“… our salvation is nearer now than when we first believed. The night is nearly over; the day is almost here.” (Romans 13:11b-12)
1. The story has an end
This is true, not in the sense that history is simply moving to a time-based conclusion, but that God’s great plan of salvation is dawning. There are countless references in the prophetic writings to “the day” or “the time” or “the set time”.
When? No one knows. Not even Jesus knew (Matthew 11:27).
Isaiah’s prophecies remind God’s people that the hallmarks of God’s “set time” include righteousness, justice and peace.

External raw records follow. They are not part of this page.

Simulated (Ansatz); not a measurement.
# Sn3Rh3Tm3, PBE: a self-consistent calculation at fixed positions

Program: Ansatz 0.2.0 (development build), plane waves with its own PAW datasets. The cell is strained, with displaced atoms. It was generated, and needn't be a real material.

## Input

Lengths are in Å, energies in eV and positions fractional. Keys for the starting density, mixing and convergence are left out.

The vice–president of the Methodist Conference, Rachel Lampard, quoted the prophet Amos in her speech to the Conference:
“Do you know what I want?
I want justice – oceans of it
I want fairness – rivers of it.
That’s what I want. That’s all I want.”
Amos 5:24 (The Message)
It’s not a matter of loving God first and then as an outcome loving our neighbour: it’s less linear and more circular. Responding to God’s love for us, seeing the sacredness of creation because God loves it, we love God and love our neighbour. In loving our neighbour, and seeking justice for them, our love for God finds concrete expression, is enriched, and we find a closeness with God. Because God has commanded us to walk with God “in the way of righteousness, along the paths of justice.”
Isaiah puts it more poetically:
The Spirit of the Lord will rest on him –
the Spirit of wisdom and of understanding,
the Spirit of counsel and of might,
the Spirit of the knowledge and fear of the Lord –
and he will delight in the fear of the Lord.
He will not judge by what he sees with his eyes,
or decide by what he hears with his ears;
but with righteousness he will judge the needy,
with justice he will give decisions for the poor of the earth.
Isaiah 11: 2-4a (NIV)
Walter Brueggeman, has written:
The vision of Isaiah is “an act of imagination that looks beyond present dismay through the eyes of God, to see what will be that is not yet. That is the function of promise (and therefore of Advent) in the life of faith. Under promise, in Advent, faith sees what will be that is not yet.”
During Advent, when we hear Mary sing out the Magnificat, we hear of kings brought down, of the rich sent away empty, of justice rebalancing the world. Why? Because the story has an end, a purpose.
Change becomes possible because …
2. The Saviour has a people
When John the Baptist comes, his challenge to those who will listen is to take seriously all the scriptures they had grown up with.
He says: ‘You’ve heard:
“Prepare the way for the Lord,
make straight paths for him.”
Mark 1:3 (NIV)
… and he challenges his hearers to straighten out their own lives and not rely on some misreading of the holy book or on the fact that they are “sons and daughters of Abraham”.
John’s warning was that the Kingdom of Heaven had come near – in Jesus. Jesus would tell people that they could know that kingdom in their own lives but the warning in John’s outburst against the Pharisees – “that brood of vipers” – was that action that reflected the values of the Kingdom of God had to be part of any individual’s response.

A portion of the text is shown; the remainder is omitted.